In cws calcperf03: revision 266105 sc/source/core/inc/interpre.hxx sc/source/core/tool/interpr3.cxx The functions MEDIAN, PERCENTILE, QUARTILE, LARGE, SMALL now use ::std::nth_element() instead of a fully sorted array. Filling entire column C as described in the second attachment on my machine needed around 12 minutes, which I think isn't that bad, given that Excel2007 needed 15 minutes to accomplish the task :-)
Reassigning to QA for verification.
verified in internal build cws_calcperf03
Issue 89976 has been fixed in master version OOo-dev 3.1 .0 (OOO310m9 Build:9396) for Windows XP and can be closed.

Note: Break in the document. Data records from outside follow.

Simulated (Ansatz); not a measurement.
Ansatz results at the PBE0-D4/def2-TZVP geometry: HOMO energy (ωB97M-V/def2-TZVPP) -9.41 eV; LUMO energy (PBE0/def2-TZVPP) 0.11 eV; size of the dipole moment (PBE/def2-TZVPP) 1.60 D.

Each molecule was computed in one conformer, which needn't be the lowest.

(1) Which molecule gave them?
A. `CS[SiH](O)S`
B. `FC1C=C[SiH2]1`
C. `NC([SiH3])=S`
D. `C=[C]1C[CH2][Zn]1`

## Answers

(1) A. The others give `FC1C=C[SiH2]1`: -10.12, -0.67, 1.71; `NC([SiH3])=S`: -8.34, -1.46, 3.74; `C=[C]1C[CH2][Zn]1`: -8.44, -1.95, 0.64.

Hello Mr. Vladimir Hitekschool: I have checked this issue in Go-oo 3.1 with czech langpack (OpenOffice.org 3.1.0 OOO310m11 build 9399 build 2009-05-27). Although this version is newer than described "OOO310m9 Build:9396", the problem with very slow opening of test file (http://www.openoffice.org/nonav/issues/showattachment.cgi/53952/test-huge%20calculations-Median.ods) is here again... Thank you for your answer.
This issue is closed automatically and wasn't rechecked in a current version of OOo. The fixed issue should be integrated in OOo since more than half a year. If you think this issue isn't fixed in a current version (OOo 3.1), please reopen it and change the field 'Target Milestone' accordingly. If you want to download a current version of OOo => http://download.openoffice.org/index.html If you want to know more about the handling of fixed/verified issues => http://wiki.services.openoffice.org/wiki/Handle_fixed_verified_issues
Sorry this issue was wrongly closed. This issue will be reopened automatically. And will be set after that back to fixed/verified.
Set to state 'fixed'.
Set back to state 'verified/fixed'. Again. Sorry for the mass of mails.
This issue is closed automatically. It should be fixed in a version with is available for longer than half a year (OOo 3.1). If you think this issue isn't fixed in the current version (OOo 3.2) please reopen it. But then please pay attention about the field 'target milestone'. The closure was approved by the Release Status Meeting at 22nd of February 2010 and it is based on the issue handling guideline for fixed/verified issues : http://wiki.services.openoffice.org/wiki/Handle_fixed_verified_issues
thorstenziehm: Hmmm....I would like to reopen this bug, but I can't (I haven't privileges for it)...